Implement secure, compliant and resilient Identity and Access Management (IAM) capabilities that enforce least privilege across human users, devices, service accounts and other Non-Person Entities (NPEs).
Organizations enforce least privilege by limiting access to Technology Assets, Applications, Services and Data (TAASD) to authorized users, services and entities with Need to Know (NTK) / Need to Access (NTA) based on approved identities, authentication strength, attributes and access rights.

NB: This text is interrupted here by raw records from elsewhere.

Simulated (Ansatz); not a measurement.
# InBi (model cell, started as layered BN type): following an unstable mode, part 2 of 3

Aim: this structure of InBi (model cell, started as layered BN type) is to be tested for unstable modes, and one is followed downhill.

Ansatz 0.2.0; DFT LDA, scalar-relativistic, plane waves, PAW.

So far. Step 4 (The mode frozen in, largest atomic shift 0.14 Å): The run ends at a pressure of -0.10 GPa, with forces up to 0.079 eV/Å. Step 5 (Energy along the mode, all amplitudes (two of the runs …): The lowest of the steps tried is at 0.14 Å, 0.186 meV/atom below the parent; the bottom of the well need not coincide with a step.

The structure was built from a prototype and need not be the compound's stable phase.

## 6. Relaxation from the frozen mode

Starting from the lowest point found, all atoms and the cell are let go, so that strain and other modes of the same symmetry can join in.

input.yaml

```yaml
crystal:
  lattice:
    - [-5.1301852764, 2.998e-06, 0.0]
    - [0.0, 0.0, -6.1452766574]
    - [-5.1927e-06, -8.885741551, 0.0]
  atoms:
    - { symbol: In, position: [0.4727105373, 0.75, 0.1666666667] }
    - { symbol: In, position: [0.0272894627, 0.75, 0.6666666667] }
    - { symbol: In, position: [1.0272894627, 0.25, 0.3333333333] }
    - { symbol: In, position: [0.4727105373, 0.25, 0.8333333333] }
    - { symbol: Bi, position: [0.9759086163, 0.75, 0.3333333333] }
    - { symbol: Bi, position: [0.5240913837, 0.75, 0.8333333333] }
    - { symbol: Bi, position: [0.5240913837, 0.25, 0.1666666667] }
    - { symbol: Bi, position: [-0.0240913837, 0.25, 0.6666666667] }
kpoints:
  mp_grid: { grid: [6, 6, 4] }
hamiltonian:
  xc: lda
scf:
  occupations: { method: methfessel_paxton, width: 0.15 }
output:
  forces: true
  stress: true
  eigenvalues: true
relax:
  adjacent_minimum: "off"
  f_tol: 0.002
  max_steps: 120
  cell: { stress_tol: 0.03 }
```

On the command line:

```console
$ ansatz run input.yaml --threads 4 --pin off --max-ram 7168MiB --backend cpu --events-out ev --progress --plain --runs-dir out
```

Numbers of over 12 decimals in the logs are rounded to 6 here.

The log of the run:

Identity is the control plane for access. The IAC domain governs the full Identity and Access Management (IAM) discipline: how identities are established, how authentication strength is set, how access rights are defined and enforced and how the principle of least privilege is applied to both human users and Non-Person Entities (NPEs). NPEs include service accounts, APIs, automated processes and devices, all of which can carry significant privilege and are frequently under-governed compared to human accounts.
The SCF's intent for IAC centers around Need to Know (NTK) and Need to Access (NTA). Those two concepts are distinct. NTK applies to information access based on role and purpose. NTA applies to system access based on function. An account should have only the access required for its specific function, verified by approved identity and authentication. That sounds simple; in practice most organizations have significant privilege sprawl that accumulated over years of provisioning without corresponding deprovisioning.
IAC is the control domain most directly exploited by attackers. Credential-based attacks, including phishing, password spray and credential stuffing, succeed when authentication controls are weak. Lateral movement succeeds when privileges are excessive. IAC controls are not optional security improvements; they are the primary defense against the techniques most commonly used in actual breaches.